Casting and forging metal have been two of the most widely used methods for producing metal components in the last century or so, but are their best days behind them now that other techniques are more competitive?
Let’s not forget, casting and forging metal offer some benefits and advantages. Casting, for example, allows for excellent dimensional accuracy, while parts produced by forging are incredibly strong. It’s no coincidence they’ve been used so widely and for so long.
Despite such advantages, however, both forging metal and casting come with some disadvantages. The most important of these is high cost. Expenditure on machinery, the energy needed to heat metals to the melting point, materials and trained personnel is high – and those costs are passed on to customers.

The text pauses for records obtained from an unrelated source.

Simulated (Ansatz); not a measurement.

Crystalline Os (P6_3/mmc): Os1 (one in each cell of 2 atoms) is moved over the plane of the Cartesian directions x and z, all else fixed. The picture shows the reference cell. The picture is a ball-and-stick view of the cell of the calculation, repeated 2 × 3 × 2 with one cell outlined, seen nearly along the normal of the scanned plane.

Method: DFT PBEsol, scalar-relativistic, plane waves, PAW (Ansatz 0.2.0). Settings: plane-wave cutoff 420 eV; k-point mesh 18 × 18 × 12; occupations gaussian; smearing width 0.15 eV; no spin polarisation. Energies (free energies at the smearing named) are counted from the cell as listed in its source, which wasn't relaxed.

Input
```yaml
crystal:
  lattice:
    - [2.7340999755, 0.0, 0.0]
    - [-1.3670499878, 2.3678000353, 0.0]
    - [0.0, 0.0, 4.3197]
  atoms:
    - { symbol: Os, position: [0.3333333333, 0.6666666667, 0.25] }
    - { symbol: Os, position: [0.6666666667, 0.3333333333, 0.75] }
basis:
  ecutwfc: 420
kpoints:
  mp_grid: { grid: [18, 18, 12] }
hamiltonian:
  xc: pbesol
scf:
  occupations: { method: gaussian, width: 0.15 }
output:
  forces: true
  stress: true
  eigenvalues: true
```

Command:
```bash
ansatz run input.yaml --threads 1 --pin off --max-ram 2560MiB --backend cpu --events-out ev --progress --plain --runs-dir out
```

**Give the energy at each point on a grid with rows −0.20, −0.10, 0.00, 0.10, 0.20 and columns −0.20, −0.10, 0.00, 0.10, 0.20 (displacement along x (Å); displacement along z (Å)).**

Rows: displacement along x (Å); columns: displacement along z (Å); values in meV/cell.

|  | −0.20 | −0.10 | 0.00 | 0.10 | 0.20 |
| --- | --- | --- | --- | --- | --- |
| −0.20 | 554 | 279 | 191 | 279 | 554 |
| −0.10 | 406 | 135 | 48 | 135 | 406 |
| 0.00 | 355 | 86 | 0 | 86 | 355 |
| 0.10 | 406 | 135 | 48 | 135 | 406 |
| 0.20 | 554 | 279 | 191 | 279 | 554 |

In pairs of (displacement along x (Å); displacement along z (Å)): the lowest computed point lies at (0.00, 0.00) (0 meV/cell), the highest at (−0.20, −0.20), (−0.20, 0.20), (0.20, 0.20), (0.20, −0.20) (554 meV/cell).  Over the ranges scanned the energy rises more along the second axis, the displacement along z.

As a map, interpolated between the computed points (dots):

With cost increasingly under the microscope in the past decade, and set to become increasingly important in coming years, there are question marks over forging and casting’s suitability for most engineering projects. This is especially true when these techniques are compared with other methods that allow costs to be kept low.
Cold forming advantages
Let’s consider cold forming as an example. For starters, this process is undertaken at room temperature, immediately slashing the cost of overheads compared with forging and casting. Secondly, while the cost of sourcing materials for forging and casting can be high since only high fluidity metals are usable, cold forming is not limited by types of grades of metal, which makes sourcing more cost effective. Finally, cold forming can meet almost any production volume need, whereas a significant amount is required to make casting and to forge economic.
Cost shouldn’t be everything, though. Other factors should be considered when selecting a technique to produce parts. However, when high-quality products, good customer support and on-time delivery should come as standard, cost usually becomes the main differentiator between techniques and service providers. And that, unfortunately for our forging and casting cousins, is why we can expect to see these techniques becoming less competitive over coming years.